The intense and emotional nature of the negotiations is not unusual at this stage of the game. What was meant to be an interim negotiating session whose main role was to produce a timeline from now until the final COP in Paris where a new agreement is to be struck, turned into a battle over familiar, longstanding issues that are inextricably tied to the negotiations on an eventual treaty. Ultimately negotiators were able to achieve compromises on a series of controversial issues—evidence that there is space for agreement and that political momentum is ramping up.

Hard fought compromises were made on issues such as reducing emissions from deforestation and degradation (REDD+), and loss and damage (financial compensation for developing countries most vulnerable to the effects of climate change for damages they would incur as temperatures increase). Crucially, a timetable was put forward to guide negotiations over the coming two years, which was arguably the most important and anticipated outcome of the talks. Small steps were made on discussions of financial contributions to fill existing funding mechanisms like the Adaptation Fund and Green Climate Fund, although this is an area of the UNFCCC process that is among the most contentious and cuts across almost every single issue under negotiation. Here are some highlighted outcomes in four major negotiating areas:

1. Structure and timeline of the 2015 agreement

Compromise was reached on the framework for a 2015 agreement, resulting in a new text for the Durban Platform for Enhanced Action (ADP) that will form the basis of negotiations going forward. The key portion of text reads: All nations should “initiate or intensify domestic preparations for their intended nationally determined contributions.” The hard-won language of “contributions” is intentionally vague and steps back from language sought by others that called for “commitments,” which would have implied mandatory actions as opposed to weaker voluntary actions. Additionally, it was agreed that these “contributions” should be ready by the end of the first quarter of 2015. The United States is among those advocating pledges be made by the end of the first quarter of 2015, while the European Union would like to see pledges on the table in 2014. The earlier countries are able to put forward pledges, the more likely a robust international review of these pledges can take place before the 2015 agreement is finalized.

Crucial language remaining in the text defines a 2015 agreement “in the context of adopting a protocol, another legal instrument or an agreed outcome with legal force under the Convention applicable to all Parties.” This text reflects a compromise by the United States—who would prefer an agreement that covers all countries by 2020—and large developing countries led by China and India who advocate for a clear division between countries based on common but differentiated responsibilities (or CBDR, a key founding principle of the UNFCCC). This language effectively kicks the conversation on emission reduction commitments and their legal nature down the road, increasing the likelihood for discord at Lima in 2014 and Paris in 2015. This new text also eliminated suggested language calling for a “legally binding treaty under international law,” for which the European Union was advocating and for which the United States would not be able to sign up. At this point, the legal nature of the agreement is still undecided, leaving it the most politically important decision facing negotiators over the next two years.

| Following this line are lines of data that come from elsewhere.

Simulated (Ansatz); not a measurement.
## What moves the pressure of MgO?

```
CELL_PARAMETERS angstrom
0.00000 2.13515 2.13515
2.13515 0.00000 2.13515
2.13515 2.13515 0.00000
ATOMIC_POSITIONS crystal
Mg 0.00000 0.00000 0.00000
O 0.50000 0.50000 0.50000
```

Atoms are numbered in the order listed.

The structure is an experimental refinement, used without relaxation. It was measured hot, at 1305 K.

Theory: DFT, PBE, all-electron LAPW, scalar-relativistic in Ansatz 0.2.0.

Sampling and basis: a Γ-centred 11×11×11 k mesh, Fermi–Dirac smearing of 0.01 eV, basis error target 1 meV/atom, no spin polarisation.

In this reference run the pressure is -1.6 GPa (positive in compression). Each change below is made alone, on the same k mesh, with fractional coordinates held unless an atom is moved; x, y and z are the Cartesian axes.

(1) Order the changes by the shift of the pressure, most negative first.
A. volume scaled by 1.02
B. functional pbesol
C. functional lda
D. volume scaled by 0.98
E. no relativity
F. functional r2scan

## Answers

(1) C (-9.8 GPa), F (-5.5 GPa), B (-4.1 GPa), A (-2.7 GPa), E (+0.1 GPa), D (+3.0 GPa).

2. Financial contributions

Finance and financial contributions have been a central part of recent negotiations, with developing countries calling for financial contributions to existing funding mechanisms before they were willing to talk about post-2020 emission reduction actions. Several fragmented pledges for new money emerged from Warsaw. The U.S. pledged $25 million as part of a major new $280 million funding initiative aimed at slowing deforestation and stemming its effect on world carbon emissions. In this initiative, the U.S. joined Norway, the U.K. and the World Bank in launching the “BioCarbon Fund Initiative for Sustainable Forest Landscapes.” The fund will provide incentives to developing countries that are taking steps to limit deforestation under the United Nations’ REDD+ program. Norway pledged substantially more—$135 million—and the United Kingdom pledged $120 million.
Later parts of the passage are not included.